Must one die to see the forms aright? From the Phaedo one may suspect so (66d–67a). However, the Republic suggests otherwise. With many years of hard training, the philosopher rulers of the Republic are said to be able to achieve knowledge of the forms, even of the Good,[25] while fully embodied. Indeed, it is precisely this perception of reality that enables them to be good and wise rulers on their return to the cave, able to discern which actions are truly courageous, temperate, and the like (Republic 484c-d; 500d; 519c–520e; 540a-b).
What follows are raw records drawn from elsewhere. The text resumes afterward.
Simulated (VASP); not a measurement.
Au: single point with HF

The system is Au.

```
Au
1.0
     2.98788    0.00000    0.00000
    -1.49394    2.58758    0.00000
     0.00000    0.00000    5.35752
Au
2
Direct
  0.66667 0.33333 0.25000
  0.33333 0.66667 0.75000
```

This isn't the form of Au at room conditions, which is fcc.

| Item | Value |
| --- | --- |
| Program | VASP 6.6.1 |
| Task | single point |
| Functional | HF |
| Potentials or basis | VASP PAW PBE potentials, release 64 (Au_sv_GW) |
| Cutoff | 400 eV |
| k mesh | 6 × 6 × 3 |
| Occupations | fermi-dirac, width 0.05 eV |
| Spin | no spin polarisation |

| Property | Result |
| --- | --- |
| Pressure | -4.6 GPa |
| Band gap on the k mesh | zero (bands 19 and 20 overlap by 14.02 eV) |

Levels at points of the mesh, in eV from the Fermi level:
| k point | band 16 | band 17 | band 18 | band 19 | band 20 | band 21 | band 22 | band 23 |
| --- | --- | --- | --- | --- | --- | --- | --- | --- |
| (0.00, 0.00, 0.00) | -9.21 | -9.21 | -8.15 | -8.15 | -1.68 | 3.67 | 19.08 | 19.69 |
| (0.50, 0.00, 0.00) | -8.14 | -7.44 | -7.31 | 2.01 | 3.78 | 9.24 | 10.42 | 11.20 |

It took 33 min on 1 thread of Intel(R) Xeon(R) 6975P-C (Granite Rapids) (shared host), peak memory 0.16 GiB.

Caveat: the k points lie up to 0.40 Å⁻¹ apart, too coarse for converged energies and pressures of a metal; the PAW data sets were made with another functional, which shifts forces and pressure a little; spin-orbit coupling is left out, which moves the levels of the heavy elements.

So Plato’s theory of forms does not provide any basis for despising embodiment. Indeed, it can be construed in such a way as to provide the very basis upon which the value of the body can be established.



[1] For a general introduction to the theory of forms and the difficult interpretative issues involved, see T. H. Irwin, “The Theory of Forms,” in Gail Fine (ed.), Plato 1: Metaphysics and Epistemology (Oxford: Oxford University Press, 1999) 143–70. For the idea that we can trace a clear line of development from early dialogues with a Socratic interest in definitions towards middle-period dialogues with a distinctively Platonic interest in forms (with the Meno and a hinge text between the two phases) see R. M. Dancy, “Platonic Definitions and Forms,” in Hugh H. Benson (ed.), A Companion to Plato (Oxford: Blackwell, 2009), 70–84; Allan Silverman, The Dialectic of Essence: A Study of Plato’s Metaphysics (Princeton: Princeton University Press, 2009). Be that as it may, the later Platonic thought is a clear and continuous development from the earlier Socratic project.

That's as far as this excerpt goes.